Planning Needs Unrelated to the Economy

  • Many planning needs are unrelated to the economy. They include:
  • Disability and retirement planning;
  • Special needs planning;
  • Beneficiary protection planning (for example, protection from divorce, creditors and/or perhaps the beneficiaries themselves); and
  • Second marriage and "blended family" protection.
  • These planning needs are often more critical for those with fewer assets than for those with more wealth.

Disability Planning

According to the Family Caregiver Alliance and recent MetLife Mature Market Study, of those Americans currently age 65 and older:

  • 43% will need nursing home care;
  • 25% will spend more than a year in a nursing home;
  • 9% will spend more than 5 years in a nursing home; and
  • The average stay in a nursing home is more than 2.5 years.
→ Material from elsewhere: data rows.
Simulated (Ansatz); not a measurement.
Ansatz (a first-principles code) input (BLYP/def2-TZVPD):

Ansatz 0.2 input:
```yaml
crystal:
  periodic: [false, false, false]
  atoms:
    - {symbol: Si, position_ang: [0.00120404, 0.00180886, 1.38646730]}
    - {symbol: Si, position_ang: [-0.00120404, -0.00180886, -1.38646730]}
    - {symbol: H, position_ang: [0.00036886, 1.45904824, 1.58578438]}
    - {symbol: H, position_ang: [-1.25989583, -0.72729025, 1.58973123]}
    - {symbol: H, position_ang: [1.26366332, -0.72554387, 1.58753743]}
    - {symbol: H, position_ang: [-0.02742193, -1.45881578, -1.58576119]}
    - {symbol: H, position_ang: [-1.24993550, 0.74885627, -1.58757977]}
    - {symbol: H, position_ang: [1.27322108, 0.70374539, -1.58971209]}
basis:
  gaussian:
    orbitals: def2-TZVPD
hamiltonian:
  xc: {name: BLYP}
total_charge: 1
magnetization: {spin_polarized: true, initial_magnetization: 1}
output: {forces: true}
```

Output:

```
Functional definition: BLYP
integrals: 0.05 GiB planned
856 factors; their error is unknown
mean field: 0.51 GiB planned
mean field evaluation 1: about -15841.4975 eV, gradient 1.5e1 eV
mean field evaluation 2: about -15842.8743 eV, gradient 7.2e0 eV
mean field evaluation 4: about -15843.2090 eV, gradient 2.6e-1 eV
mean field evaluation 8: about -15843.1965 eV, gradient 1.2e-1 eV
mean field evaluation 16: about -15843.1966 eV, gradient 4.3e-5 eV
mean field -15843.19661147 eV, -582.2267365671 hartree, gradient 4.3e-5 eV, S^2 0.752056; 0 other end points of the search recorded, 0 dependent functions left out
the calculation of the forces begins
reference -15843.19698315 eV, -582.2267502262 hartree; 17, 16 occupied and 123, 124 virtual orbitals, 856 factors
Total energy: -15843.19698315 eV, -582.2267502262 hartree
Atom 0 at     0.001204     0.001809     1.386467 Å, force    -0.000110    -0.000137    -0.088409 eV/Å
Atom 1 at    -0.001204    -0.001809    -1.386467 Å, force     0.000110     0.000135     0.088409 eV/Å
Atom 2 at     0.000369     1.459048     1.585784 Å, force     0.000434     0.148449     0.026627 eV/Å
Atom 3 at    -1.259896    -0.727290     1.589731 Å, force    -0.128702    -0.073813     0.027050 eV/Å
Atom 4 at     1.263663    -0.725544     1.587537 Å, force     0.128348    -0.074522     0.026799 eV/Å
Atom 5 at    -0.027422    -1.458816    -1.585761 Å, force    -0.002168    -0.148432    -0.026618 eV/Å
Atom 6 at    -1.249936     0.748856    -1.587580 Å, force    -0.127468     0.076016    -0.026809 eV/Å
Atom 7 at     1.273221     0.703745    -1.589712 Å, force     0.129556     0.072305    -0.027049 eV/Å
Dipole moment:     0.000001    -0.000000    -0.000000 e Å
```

Nursing home costs are increasing much faster than the inflation rate would imply. Thus, many of us quite appropriately are very worried about how we will pay for that kind of care if we need it.

Planning Tip: Careful consideration of how to pay for long-term care is critical for most individuals.

Also of concern to many people is who will provide long-term care and whether those caregivers will care for us in the way we desire. For many, there is a strong desire to stay at home as long as possible. For others, the companionship found in an assisted living facility makes that choice preferable. Still others need care that cannot be provided at home or only at a prohibitive cost. And, not surprisingly, these goals often change over time and with changing circumstances.

Planning Tip: A trust that sets forth your current, carefully thought-out disability objectives is the best way to ensure that your planning meets your personal goals and objectives.

Special Needs Planning

Special needs planning is another area unrelated to the economy. According to the 2002 U.S. census:

  • 51.2 million people reported having a disability;
  • 13-16% of families have a child with special needs;
  • Autism occurs every 1 in 150 births and between 1 and 1.5 million Americans have an Autism spectrum disorder.

Failure to properly plan for a person with special needs can have disastrous consequences, especially if the person is receiving government benefits.

Planning Tip: A Special Needs Trust that incorporates specific care provisions is a critical component of the planning necessary for a special needs person who needs ongoing support.

Planning Tip: Insurance on the lives of the parents or grandparents of a special needs person frequently funds the ongoing care of that special needs beneficiary.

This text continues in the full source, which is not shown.